The examples of chengyu in Table 5 clearly show the achievements of the cpr-score for very fixed Chinese phrases: contrary to what might have been expected, the score works particularly well. Being non-inflectional, mostly isolating and having under-gone few influences from other languages, Mandarin Chinese is actually well suited for testing linguistic extraction algorithms, in spite of some technical adaptations.

An important finding of the IdiomSearch experiment, thanks to extensive testing with Chinese, is that statistical association of morphemes/words is partly discontinuous, even within established phrases. This contradicts the intuition that adding one element at a time to a n-gram allows to narrow down the probabilities. Not only is frequency of minor importance in the statistical association of words or morphemes, but there is no strict continuity between the elements. Suppose, for instance, that ABCD is a common PU or constructional idiom in English. Thanks to the cpr-score, it is possible to measure the statistical association between A + B + C + D. It is also possible to compute the score for A + B + C. Intuitively, one may be tempted to think that A + B + C is incomplete (as D is missing), and that the statistical score for ABC will therefore be lower than for ABCD. This is indeed often the case, but there are many counterexamples showing that the statistical association is much more complex, as internal PUs may interact with the overall score.

Table 6 illustrates this point for the communicative English phrases long time no see and the next thing I knew, and for the Chinese proverb 书中自有黄金屋Footnote 7.

For both English phrases and for the Chinese proverb in Table 6, one can clearly see that adding a gram to the sequence, although it brings the sequence closer to the complete phrase, does not necessarily yields a higher statistical score at each level. These examples also suggest that the best method for extracting longer PUs is not bottom-up but top-down: starting at the level of a gram, adding one gram at a time, and checking the statistical association on the corpus at each level, will not yield good results, because the association is sometimes discontinuous, as between long time and long time no. On the contrary, the method used in the IdiomSearch experiment was top-down, in the sense that all n-grams (ranging from bigrams to 7-grams) were extracted (with a frequency threshold of 3 occurrences for 200 million tokens); the association was measured for each n-gram at all levels, which made it possible to extract even idiomatic 7-grams. The difficulty, however, remains for cases such as the Chinese proverb in Table 6, because the maximum frequency and association scores are already reached at the level of the 5-gram, whereas the full proverb is a 7-gram. This is one of the reasons why the algorithm has to be slightly adapted for each language, applying the general principle of the baboushka (Russian nesting dolls), or encapsulation: for long PUs such as 7-grams, a fine-tuned analysis of the associations between the internal grams is crucial.
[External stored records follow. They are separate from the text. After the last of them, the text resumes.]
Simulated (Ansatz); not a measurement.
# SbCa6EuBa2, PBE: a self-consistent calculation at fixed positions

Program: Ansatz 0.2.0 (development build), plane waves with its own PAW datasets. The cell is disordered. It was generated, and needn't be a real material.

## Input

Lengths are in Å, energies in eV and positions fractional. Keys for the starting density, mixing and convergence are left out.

3.3 A Probabilistic Network of Constructions

As mentioned in the introduction, constructionist approaches view grammar as a complex network of constructions, and several researchers hold the view that this network is based on probabilistic principles [8, 21].

Thanks to the specific problems posed by the Chinese language (as it is non-inflectional and unsegmented), some additional experiments were carried out within the framework of IdiomSearch.

In the first place, applying the statistical association score to an unsegmented language poses the question of the artificial segmentation in European languages. Tea cup, for instance, can be written in one word or two words, à l’aéroport is considered as a sequence of 3 words in French but the Spanish equivalent al aeropuerto as a two word sequence.

A widely accepted view in construction grammar [3] is precisely that constructional idioms exist both at syntactic and morphological level. A constructional idiom is then defined as a syntactic or morphological schema in which at least one position is fixed [3]. This is, for instance, the case in This is the life, but also in adjectives such as un-believable (in which -able cannot be replaced by -ible or other suffixes). Constructional morphology views complex words just as complex syntactic constructions. All constructions are partly fixed, but there is a cline from schematic to substantive constructions.

The specific claims about constructional morphology [3] have been made on the basis of solid examples and of cognitive experimentation, but the question arises of their statistical foundation in corpora. In order to test this hypothesis on a wide scale, it would be necessary to apply morphological segmentation to a whole corpus. In the meantime, preliminary experiments with the cpr-score indeed confirm that many words composed of several morphemes display association scores that are quite comparable to those obtained for PUs, especially for fully idiomatic PUs or idioms.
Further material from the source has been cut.